Building an Antiracist Community
Musical Chairs, Scarcity and Replacement Theory
Musical chairs is a game most of us likely played at some time or other. Chairs are placed in a couple of rows; back-to-back with one less than there are participants. Someone turns on the music, and the players begin circling the two rows. When the music is abruptly stopped, everyone hustles to grab a chair. The person who fails to get their posterior on a chair is out of the game. Another chair is removed, and the game continues until there remains only one chair and two participants.
Musical chairs is based on the premise of scarcity, meaning there is not enough for everyone. The winner is the one who is quickest at grabbing the remaining chair.
While musical chairs can be a fun, competitive game, it also illuminates a perceived challenge we often face when it comes to living in a community. If our dominant model for living is one of scarcity then everyone else is our competitor for whatever resource we deem to be in short supply.
The softer version of this scarcity model can be seen in congregations and community groups that have a difficult time welcoming new members or participants out of fear that in doing so they will lose something of value. It is OK if new people come and watch the game, stand around on the sidelines so to speak. But the minute they say they would like to get involved, members operating out of a sense of scarcity experience a threat to their leadership, their voice, or whatever it is that gives their involvement meaning. Scarcity insists that someone is going to be left out. There simply aren’t enough chairs.

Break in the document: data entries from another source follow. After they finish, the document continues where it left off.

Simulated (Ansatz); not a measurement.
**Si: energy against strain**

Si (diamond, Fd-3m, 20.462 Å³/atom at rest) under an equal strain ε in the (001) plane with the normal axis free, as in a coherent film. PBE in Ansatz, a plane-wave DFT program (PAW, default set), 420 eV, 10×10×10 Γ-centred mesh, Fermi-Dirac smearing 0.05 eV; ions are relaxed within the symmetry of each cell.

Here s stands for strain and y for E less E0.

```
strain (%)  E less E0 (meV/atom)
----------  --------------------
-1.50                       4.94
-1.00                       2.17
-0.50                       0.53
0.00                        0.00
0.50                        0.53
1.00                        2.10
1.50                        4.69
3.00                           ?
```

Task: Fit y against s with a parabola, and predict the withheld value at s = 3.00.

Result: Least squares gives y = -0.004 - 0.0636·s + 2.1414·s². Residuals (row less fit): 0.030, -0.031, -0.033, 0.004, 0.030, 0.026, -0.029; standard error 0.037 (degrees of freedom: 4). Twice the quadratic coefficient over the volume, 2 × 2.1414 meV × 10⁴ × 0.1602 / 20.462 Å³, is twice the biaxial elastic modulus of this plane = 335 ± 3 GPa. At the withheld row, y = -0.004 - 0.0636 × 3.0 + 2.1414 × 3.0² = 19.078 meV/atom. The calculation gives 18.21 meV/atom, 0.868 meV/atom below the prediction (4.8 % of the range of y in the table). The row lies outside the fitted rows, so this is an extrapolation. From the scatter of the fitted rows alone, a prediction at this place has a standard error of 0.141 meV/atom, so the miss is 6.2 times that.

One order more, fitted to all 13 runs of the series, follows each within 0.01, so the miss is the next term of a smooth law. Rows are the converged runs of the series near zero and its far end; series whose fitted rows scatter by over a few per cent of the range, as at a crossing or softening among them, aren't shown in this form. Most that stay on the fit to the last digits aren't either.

The hard version of this scarcity model is seen in the pernicious notion of “replacement theory”, which is a growing and influential scare tactic of white supremacist groups and is given full-throated support by prominent people like Fox News celebrity Tucker Carson as well as various far-right politicians, including the senator next door, Ron Johnson from Wisconsin. Replacement theory doubles down on a feeling of scarcity by insisting those groups perceived as outsiders will take the chairs which rightfully belong to the insiders.
“Jews will not replace us”, was the rallying cry of the white supremacists that descended on Charlottesville, Virginia, with the violent intent of stopping the removal of Robert E Lee’s statue, a hero of the Confederacy and today’s white supremacists. In this twisted aberration of musical chairs, straight white males are being replaced and left out by Jews, Black, Indigenous and people of color, and the LGBTQ+ community. The far-right terrorist who killed 23 people in El Paso, Texas, drove 10 hours in order to “stop the Hispanic invasion of Texas.” He specifically referenced replacement theory. The young gunman who executed 10 people in a Black neighborhood of Buffalo, New York, specifically referenced the replacement theory. It was 31 white supremacists driven by this same ideology that was recently arrested in Idaho with plans of attacking a Gay Pride Parade.
Senator Ron Johnson, Tucker Carlson, and the many others instilling fear of being a musical chairs loser would likely deny being a white supremacist. But it is difficult, if not impossible to find any daylight between their rhetoric and the rhetoric of white supremacists that resort to violence. Carlson stated on air that Joe Biden wants to “change the racial mix of the country” and “reduce the political power of people whose ancestors lived here.” Ron Johnson said it was the Democrats’ goal to “remake the demographics of this country so they can stay in power”.
The irony of replacement theory is, of course, more than apparent to First Nation people who suffered genocide and literal replacement at the hands of white settlers. Besides the inherent racism of replacement theory, the common denominator of the soft version and the hard version of scarcity is the firm belief there is not enough for everyone and therefore some have to be losers.
Musical chairs can be a fun game, but as a framework for how we live in a community, there are no winners, only losers. We miss out on the gifts, the talents, the contributions of those who have been denied a chair, and we are forced to live with the anxiety we may someday be among them. The ready-at-hand alternative is to grab an extra chair, expand the circle and live knowing there is enough for all.
Tim Johnson is a retired pastor of the United Church of Christ.